Tactics Journal

by Kyle Boas

Analyzing football tactics

Rico Lewis deserves to start regularly

May 7, 2023 - 67 days since his last start, 18-year-old Rico Lewis reminded everyone why he deserves to start regularly for Manchester City when they played Leeds yesterday.

I forgot how crisp his touches were and how good he is at moving to open space for others. His spatial awareness, tight control, and agility set him apart from other options in that inverted full-back position.

I’d put him above John Stones in quality for that position, but Stones has years more experience, so he edges out Lewis in the short-term. Stones is playing out of position, so the fact that he is even considered an option is remarkable.

Figure 1.1 - Lewis threads a pass to Erling Haaland.

Lewis’ ability to pick the correct pass is an underrated trait of his. In Figure 1.1, he weights the pass perfectly so that Erling Haaland doesn’t even need to break stride. The ball is planted directly on his left foot between two defenders, with one more defender breathing down his neck as he makes the pass.

Figure 2.1 - Lewis moves forward to give De Bruyne space. De Bruyne passes to Mahrez, and Lewis continues his run.
Figure 2.2 - Lewis continues his run, dragging defenders, which opens space for Gündoğan on the edge of the box.

Helping others by moving away from them to create the space needed is something Lewis excels at. The goal is not always to move to receive the ball; it is to move to create space for someone else. Drag defenders with you, and a free man will appear somewhere.

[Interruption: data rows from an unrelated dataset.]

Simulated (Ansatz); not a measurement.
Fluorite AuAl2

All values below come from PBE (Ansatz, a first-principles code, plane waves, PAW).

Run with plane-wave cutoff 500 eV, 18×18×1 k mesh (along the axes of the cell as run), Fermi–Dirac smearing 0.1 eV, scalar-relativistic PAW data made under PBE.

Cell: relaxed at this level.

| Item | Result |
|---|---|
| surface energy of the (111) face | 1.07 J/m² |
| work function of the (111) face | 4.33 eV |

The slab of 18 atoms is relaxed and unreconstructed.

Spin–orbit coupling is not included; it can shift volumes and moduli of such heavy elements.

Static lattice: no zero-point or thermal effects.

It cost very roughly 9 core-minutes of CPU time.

Figure 3.1 - Gündoğan passes to Lewis.
Figure 3.2 - Lewis passes to Haaland, and then immediately moves.
Figure 3.3 - Haaland receives the ball.

Pass and move. Many players, including some Manchester City players, should watch young Rico Lewis at work because he has mastered this. Between Figure 3.2 and 3.3, his movement opens the space for Haaland to run into.

The important part is that it’s immediate, no delay. Pass, move, don’t think. Defenses can’t handle it.

Figure 3.4 - Haaland drives into the space Lewis left, and then passes to Mahrez.
Figure 3.5 - Haaland and Lewis continue their run to open space behind them. Mahrez passes to Gündoğan.

Haaland follows suit. Pass and move, no delay. They’re not expecting to get the ball; they’re creating space. Every defender is distracted, they must follow Haaland, so they forget about Gündoğan on the edge of the box.

Throughout the match, Lewis is constantly scanning, looking for space, seeing where there’s not enough space, then calculating the perfect move to open space.

This is something Julian Alvarez could work on. Julian doesn’t move enough. Rico Lewis is never reactive; he’s always proactive. Alvarez is reactive, but he has a high enough work-rate where, if coached, he can quickly be as active and aware as Lewis. Alvarez doesn’t seem to know when to move; there’s a delay. There can be no delay.

Figure 4.1 - Lewis passes to Haaland on his left foot out of the reach of the defender.

This post only focuses on his movement and passing. There’s more. Defensively, he’s solid, similar to a nat. He’s always buzzing around, and his work-rate, paired with his quickness, gives him enough of an edge to make him a solid complementary defender. He excels offensively.

Rico Lewis performed so well today; he should be the one to mark Rodrygo when Manchester City face Real Madrid in the Champions League Semi-Final on Tuesday.

That would allow Manuel Akanji to play right-back instead of Kyle Walker, whose poor positioning at right-back up against Vinicius Jr. really worries me. Additionally, Akanji has looked uncomfortable both on the ball and off the ball at left-back.

Nathan Ake picked up an injury in today’s match, making a trip to the Santiago Bernabéu very tricky.

A double-team of Manuel Akanji and John Stones on Vinicius Jr., with Rico Lewis 1v1 against Rodrygo with the help of Ruben Dias, is something I think would work.